Opinion
December 31, 1991
Appeal from the Supreme Court, Clinton County (Plumadore, J.).
On May 10, 1985, defendant signed a document which plaintiff characterizes as a credit extension agreement. The agreement provides that plaintiff is to perform services as a freight forwarder and customs house broker and extend credit to defendant while handling defendant's shipments of merchandise at a variety of ports and locations. The agreement contained on its face the legend "shipments handled pursuant to terms and conditions of service on reverse side of our invoice".
This action is to recover upon an unpaid invoice. The complaint alleges that all of plaintiff's invoices refer to the credit extension agreement and state that those who utilize plaintiff's services consent to jurisdiction in the Supreme Court, Clinton County. Defendant moved pursuant to CPLR 3211 to dismiss the complaint for lack of personal jurisdiction, contending that it is a Florida corporation not doing business in New York and has no offices, employees, bank accounts or assets in this State, nor is there a contract between the parties which establishes venue in this State. Defendant asserts that plaintiff was relying solely upon the invoice which defendant had not signed, nor had defendant knowingly consented to New York as the venue for litigation. Supreme Court granted the motion, holding that defendant could not be bound by the terms of invoices or consent to jurisdiction by means of documents it had not yet seen, and that the record lacked evidence of any other contact with New York.
On this appeal, plaintiff contends that the affidavit of Ernest Dossin, its vice-president of credit and collections, established that it had handled over 30 shipments for defendant, that defendant had paid each invoice submitted, and that all of its invoices contained the provision providing for consent to jurisdiction in New York. Plaintiff argues that all of the invoices were received and paid by defendant without objection, thereby forming a binding contract between the parties which incorporated the invoice terms.
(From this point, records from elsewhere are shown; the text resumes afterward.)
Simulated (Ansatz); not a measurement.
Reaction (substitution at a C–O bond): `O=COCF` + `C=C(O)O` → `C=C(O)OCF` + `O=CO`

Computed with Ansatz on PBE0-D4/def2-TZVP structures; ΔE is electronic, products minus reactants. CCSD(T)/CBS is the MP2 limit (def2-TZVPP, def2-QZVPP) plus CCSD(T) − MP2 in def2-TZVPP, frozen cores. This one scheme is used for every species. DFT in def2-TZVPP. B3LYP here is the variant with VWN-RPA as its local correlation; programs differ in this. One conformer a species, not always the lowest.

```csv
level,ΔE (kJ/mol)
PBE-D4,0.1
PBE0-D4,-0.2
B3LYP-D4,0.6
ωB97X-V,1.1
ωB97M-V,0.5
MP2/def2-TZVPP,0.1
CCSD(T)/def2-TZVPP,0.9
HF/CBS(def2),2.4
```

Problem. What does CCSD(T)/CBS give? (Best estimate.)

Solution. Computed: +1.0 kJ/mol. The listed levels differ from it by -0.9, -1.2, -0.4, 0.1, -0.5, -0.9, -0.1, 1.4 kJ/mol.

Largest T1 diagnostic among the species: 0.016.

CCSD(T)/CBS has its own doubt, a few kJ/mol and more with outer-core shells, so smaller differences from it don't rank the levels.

We initially observe that while both parties discuss the invoices, neither one has placed a copy into this record. In addition, while defendant states that it has not signed the invoices, nothing in the record suggests that it had not seen the invoices or that it was unaware of the nature of the terms thereon during the parties' extended course of business using the invoice form. Here, the original agreement between the parties specifically referred to the invoice terms and conditions. Similar forum designation clauses have been upheld as valid even for a single transaction (Carnival Cruise Lines v Shute, 499 US ___, 111 S Ct 1522). Other than the conclusory statement by its president that defendant did not knowingly consent to the venue of litigation with plaintiff in New York and that it did not sign the invoice, defendant has not addressed its extended business relationship with plaintiff in which the invoice was used throughout. Defendant has failed to sustain its burden to establish either the invalidity of the clause in the invoice or its nonapplicability to the subject action.
Mikoll, Yesawich Jr., Levine and Mercure, JJ., concur. Ordered that the order is reversed, on the law, with costs, and motion denied.